Nope, they're all on blumats, so there's no wet/dry cycle.

Found this on rootbound plants,makes sense........I'm sure most of you know this stuff,but it's a good reminder.

It will be interesting to see the rootball after harvest anyways (which is this weekend).

Something else to note is that I've also seen the differences the effect has under the light of MH and HPS. For quite a # of years I have seen this "under the HPS light" yellowing. I had a 5k garden with both MH and HPS bulbs,only the ones that yellowed despite being rootbound were under the HPS bulbs.

That does bring up an interesting point...the two greener girls also lived under 6500k lighting for the first 30 days of flower.
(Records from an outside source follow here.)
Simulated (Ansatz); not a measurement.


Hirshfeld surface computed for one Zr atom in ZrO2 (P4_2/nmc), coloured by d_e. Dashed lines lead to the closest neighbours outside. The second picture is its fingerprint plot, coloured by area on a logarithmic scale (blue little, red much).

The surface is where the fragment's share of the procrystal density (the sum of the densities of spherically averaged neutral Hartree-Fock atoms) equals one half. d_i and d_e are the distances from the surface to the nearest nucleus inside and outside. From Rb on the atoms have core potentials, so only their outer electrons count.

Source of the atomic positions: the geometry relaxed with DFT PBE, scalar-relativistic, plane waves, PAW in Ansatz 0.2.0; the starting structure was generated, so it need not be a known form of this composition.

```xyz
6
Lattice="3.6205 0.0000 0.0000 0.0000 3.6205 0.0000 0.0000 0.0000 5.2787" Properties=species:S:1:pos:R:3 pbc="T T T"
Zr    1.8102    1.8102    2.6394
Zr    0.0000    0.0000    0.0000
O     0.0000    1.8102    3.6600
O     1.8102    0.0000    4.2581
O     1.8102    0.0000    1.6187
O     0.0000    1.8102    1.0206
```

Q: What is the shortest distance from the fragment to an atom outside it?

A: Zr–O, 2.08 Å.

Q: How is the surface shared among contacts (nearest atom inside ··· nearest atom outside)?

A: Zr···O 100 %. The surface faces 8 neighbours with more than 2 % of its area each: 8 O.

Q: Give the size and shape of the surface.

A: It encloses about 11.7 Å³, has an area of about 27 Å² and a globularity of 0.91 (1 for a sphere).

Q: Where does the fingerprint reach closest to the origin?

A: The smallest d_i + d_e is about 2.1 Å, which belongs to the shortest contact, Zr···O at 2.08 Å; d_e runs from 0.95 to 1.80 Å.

I'd raise my lights. I have this now and then on taller plants and always under hot spots from my hoods or where I get a bit too much over lapping light. I believe the plants cannot keep up with the excess radiation they are getting and need more carbon/nutes. When I raise my lights, the problem slowly fades away or gets no worse. Plus this is why I got away from the dry mix nute regimen. I don't believe that these soils have enough nute availability...... which may change over time as you improve your soil and re-use. But for the first several uses the blood/bone are still breaking down and offer little to your plant which is demanding more.
My 2 cents/

Good stuff.

I upgraded from 250->600 mid-flower, and I may have run the new light a bit close for comfort.
 

headshot

Member
So I got the LC10+7 and I was wondering if anyone had experience using this in recipe 3? IT has more stuff in it then regular humic acid and I read somewhere else that its better not to mix the lc10+7 in the tea but would I use this in replacement of regular humic and just bubble 1 tbs per gallon with my teas or would i feed it only once a week or so and skip the humic in the teas? Thanks in advance :p
 

delerious

Active member
So I got the LC10+7 and I was wondering if anyone had experience using this in recipe 3? IT has more stuff in it then regular humic acid and I read somewhere else that its better not to mix the lc10+7 in the tea but would I use this in replacement of regular humic and just bubble 1 tbs per gallon with my teas or would i feed it only once a week or so and skip the humic in the teas? Thanks in advance :p

I use it as a foliar - no bubbling, just add to water and spray the leaves about once per week.
 

delerious

Active member
So that would obviously replace the need for regular humic acid in the tea right?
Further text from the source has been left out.